'There's a no-choice menu. You either like it or lump it. There are few cheffy indulgences, hardly any blowsy carbs. But it's some of the loveliest food I've eaten in ages'
Confession: I was avoiding the Clove Club. "Why?" you might ask. After all, this is a restaurant from a trio of chaps (chef Isaac McHale and his front-of-house cohorts Daniel Willis and Johnny Smith) who have for years been running ecstatically received foodie events in parks, or abandoned Canary Wharf office blocks, or upstairs rooms of historical pubs.
The answer is, I didn't fancy it. I've eaten at the Canary Wharf and upstairs room gigs. I didn't like the look of some of the dishes endured by early reviewers – a big old leek, split open and rogered with smoked mussels, gave me the particular groo. And the spartan room in the old Shoreditch Town Hall wasn't gladdening my comfort-loving heart.
Then a hotshot foodie pal dragged me along for lunch at the homemade charcuterie-draped bar and I was silenced. Silenced by the gorgeousness of a dish that's a McHale signature, buttermilk fried chicken: nuggets fit for a deity on a nest of pine twigs, the outsides crisp, the insides supple, with a fleeting fragrance from pine salt – not in an Airwick way, more a whiff of astringent woodiness. Speechless at rosy lamb with rösti on top, less proletarian potato cake and more dadaist doodle. "You need to go back for dinner," the pal said as my pupils dilated with every mouthful.
So I do. This time, we're in the dining room, high-ceilinged, long-windowed and clattery, a space of almost Presbyterian plainness. The only colour comes from the azure-tiled kitchen, which isn't just open, it's positively splayed. From here, apron-clad staff – chefs and servers – dive about ferrying dishes: baskets of McHale's nutty, intense sourdough, or cocktails laced with homemade cordials and aromatics. I've sniped about chefs waiting tables in the past, but when the kitchen is virtually part of the room, and the chef doesn't appear from nowhere like a rabbit out of a hat, I'll make an exception.
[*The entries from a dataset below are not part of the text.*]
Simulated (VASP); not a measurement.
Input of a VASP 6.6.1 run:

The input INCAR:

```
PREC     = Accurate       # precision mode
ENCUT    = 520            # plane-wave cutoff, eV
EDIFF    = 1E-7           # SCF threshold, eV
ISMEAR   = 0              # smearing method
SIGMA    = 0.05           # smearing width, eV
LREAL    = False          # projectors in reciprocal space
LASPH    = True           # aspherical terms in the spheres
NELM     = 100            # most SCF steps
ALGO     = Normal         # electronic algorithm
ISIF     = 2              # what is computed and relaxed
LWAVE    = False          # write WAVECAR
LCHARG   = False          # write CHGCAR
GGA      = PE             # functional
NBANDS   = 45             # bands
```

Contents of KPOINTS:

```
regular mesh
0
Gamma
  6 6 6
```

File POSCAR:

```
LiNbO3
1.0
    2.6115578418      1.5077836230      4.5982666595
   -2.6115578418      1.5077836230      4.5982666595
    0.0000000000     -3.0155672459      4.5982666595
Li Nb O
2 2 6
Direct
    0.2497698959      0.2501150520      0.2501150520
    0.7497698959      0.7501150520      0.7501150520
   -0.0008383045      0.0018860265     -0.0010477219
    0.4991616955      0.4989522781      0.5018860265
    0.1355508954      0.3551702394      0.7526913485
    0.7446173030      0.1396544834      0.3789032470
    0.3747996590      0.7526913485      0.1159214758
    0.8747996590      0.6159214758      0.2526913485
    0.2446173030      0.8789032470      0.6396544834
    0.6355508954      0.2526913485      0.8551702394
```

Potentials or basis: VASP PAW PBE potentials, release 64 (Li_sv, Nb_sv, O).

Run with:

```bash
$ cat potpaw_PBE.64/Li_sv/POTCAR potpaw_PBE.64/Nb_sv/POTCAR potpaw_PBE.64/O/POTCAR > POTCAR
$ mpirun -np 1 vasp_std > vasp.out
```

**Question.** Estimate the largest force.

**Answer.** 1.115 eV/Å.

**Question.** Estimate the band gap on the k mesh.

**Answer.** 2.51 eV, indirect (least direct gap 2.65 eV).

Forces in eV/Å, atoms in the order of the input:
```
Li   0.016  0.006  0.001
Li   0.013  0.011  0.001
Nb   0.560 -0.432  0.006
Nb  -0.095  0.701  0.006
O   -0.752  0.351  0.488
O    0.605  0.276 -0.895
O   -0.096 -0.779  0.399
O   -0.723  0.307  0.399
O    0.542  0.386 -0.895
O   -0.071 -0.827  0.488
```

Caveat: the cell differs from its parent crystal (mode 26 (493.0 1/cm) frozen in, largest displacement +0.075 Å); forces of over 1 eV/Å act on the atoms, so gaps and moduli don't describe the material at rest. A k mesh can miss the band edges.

There's a no-choice menu, a gentle £47 for eight courses. You either like it or lump it. There are few cheffy indulgences (unless you count putting your own-made petit four "teacakes" in carefully reconstructed Tunnock's wrappers), hardly any blowsy carbs. But it's some of the loveliest food I've eaten in ages.
McHale has a way with a vegetable. Asparagus comes with a dollop of gochujang (Korean fermented chilli paste), mayo and ground black sesame, a feisty trio. What's billed as a salad, a beautiful, painterly dish, delivers bursts of intense pleasure: perfectly slow-poached pheasant's egg, snowy-white almonds, crisp, peppery radishes with their leaves, chive flowers, tendrils of creamy, home-cured lardo, the sweetest, greenest peas… Oh, so much more. Underneath is fresh ricotta with a perfectly judged wink of truffle oil; on top, a snowstorm of fresh truffle, flakes and folds of it – utmost luxury.
I haven't room to drone on about the elderflower-vinegared mackerel or the anchovied lamb, not even the little smoked neck collops that are almost the star of the meal. My main quibble with this style of cooking – a bit Redzepi, a bit Aizpitarte, a bit Henderson– usually comes at pudding stage: I've waded through many an avocado or artichoke atrocity in the name of modernity. Here the technique is out there – strawberries and cream starring different textures of the fruit and a cloud-light sheep's milk; almost toffeed prune ice-cream with a sorbet made from the kernels – but it's stuff you actually want to eat.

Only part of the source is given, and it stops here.